It was recently reported that the world’s largest container ship docked at Felixstowe in Suffolk. The MSC Loeto has a capacity of 24,346 TEU, which is 20ft equivalent units and means that it can carry 24,346 standard shipping containers. The vessel is 400m long and was launched in April from Ningbo in China.
These supersized container vessels, also known as megaships or ULCVs (Ultra Large Container Vessels), are becoming increasingly common. ULCVs are defined as vessels that are up to 400m in length and have a capacity of over 18,500 TEU. Until the year 2000, the maximum capacity for a container ship was 10,000 TEU.

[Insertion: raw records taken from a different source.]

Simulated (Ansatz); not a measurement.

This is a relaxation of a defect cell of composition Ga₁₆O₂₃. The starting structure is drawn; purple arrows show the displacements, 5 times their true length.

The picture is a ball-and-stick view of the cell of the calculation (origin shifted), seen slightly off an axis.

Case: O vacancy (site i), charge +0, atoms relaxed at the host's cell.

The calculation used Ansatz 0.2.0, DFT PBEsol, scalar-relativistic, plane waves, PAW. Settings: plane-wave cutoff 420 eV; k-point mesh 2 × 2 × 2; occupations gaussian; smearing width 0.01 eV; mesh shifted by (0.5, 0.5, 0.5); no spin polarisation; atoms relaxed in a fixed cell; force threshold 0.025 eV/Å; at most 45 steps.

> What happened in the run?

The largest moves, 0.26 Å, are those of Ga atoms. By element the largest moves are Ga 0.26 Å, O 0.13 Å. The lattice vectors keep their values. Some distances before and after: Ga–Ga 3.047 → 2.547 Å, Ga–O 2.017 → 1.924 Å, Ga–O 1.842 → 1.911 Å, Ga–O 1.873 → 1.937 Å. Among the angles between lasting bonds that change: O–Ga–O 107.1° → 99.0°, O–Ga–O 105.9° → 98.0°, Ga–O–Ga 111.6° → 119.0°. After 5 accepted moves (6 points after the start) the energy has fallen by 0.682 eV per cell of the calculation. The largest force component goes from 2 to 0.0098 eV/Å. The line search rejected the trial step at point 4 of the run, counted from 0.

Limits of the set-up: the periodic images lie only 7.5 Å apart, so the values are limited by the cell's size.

Maersk Line introduced a series of 13,000 TEU vessels in 2013, just 10 years ago. Every year since then, larger container ships have been introduced until we have arrived at today’s mega 24,000 plus TEU vessels. However, there is some debate as to just how beneficial these megaships are to the maritime industry. Here’s a look at some of the pros and cons.
Megaships have been developed because they can reduce the operational costs of shipping lines, making them more competitive and profitable. The credit crunch of 2008-9 saw some shipping companies operating at a loss, and this drove the urgency for strict economies of scale.
The more containers a ship can carry, the lower the cost per unit, and this has led to vessel sizes doubling within a decade. However, the increased capacity has not always matched demand, meaning that prices have become even more competitive and this has ultimately benefited exporters rather than the shipping lines.
There is an increasing emphasis on reducing CO2 emissions in the shipping industry, and meeting the 2050 zero carbon targets. Larger vessels are considered to be more environmentally friendly because they can carry more containers, thus reducing the amount of voyages needed to transport the equivalent amount of goods.
They are also constructed to modern standards and are more fuel efficient than older models, and produce less harmful emissions. Mega vessels sail at slower speeds, conserving fuel and resulting in less pollution. They also improve the efficiency of the supply chain, reducing the overall amount of journeys required.
One of the biggest problems of megaships is that the infrastructure is not fully developed to cope with them. This means that they can only call at a limited number of ports, as they require extended turning lanes, bigger cranes for uploading and loading cargo, and more warehouse and haulage capacity.
They are also more of a hazard when sailing along narrow and congested routes, as was demonstrated by the blockage of the Suez Canal by the 400m long Ever Given in March 2021. Currently, only Asia-Europe shipping routes are able to cope with supersized vessels, which limits their usefulness.
Megaships also represent a higher liability to shipping companies, with higher losses in the event of an accident and higher insurance premiums. They are high maintenance assets that must operate at full volumes to remain profitable.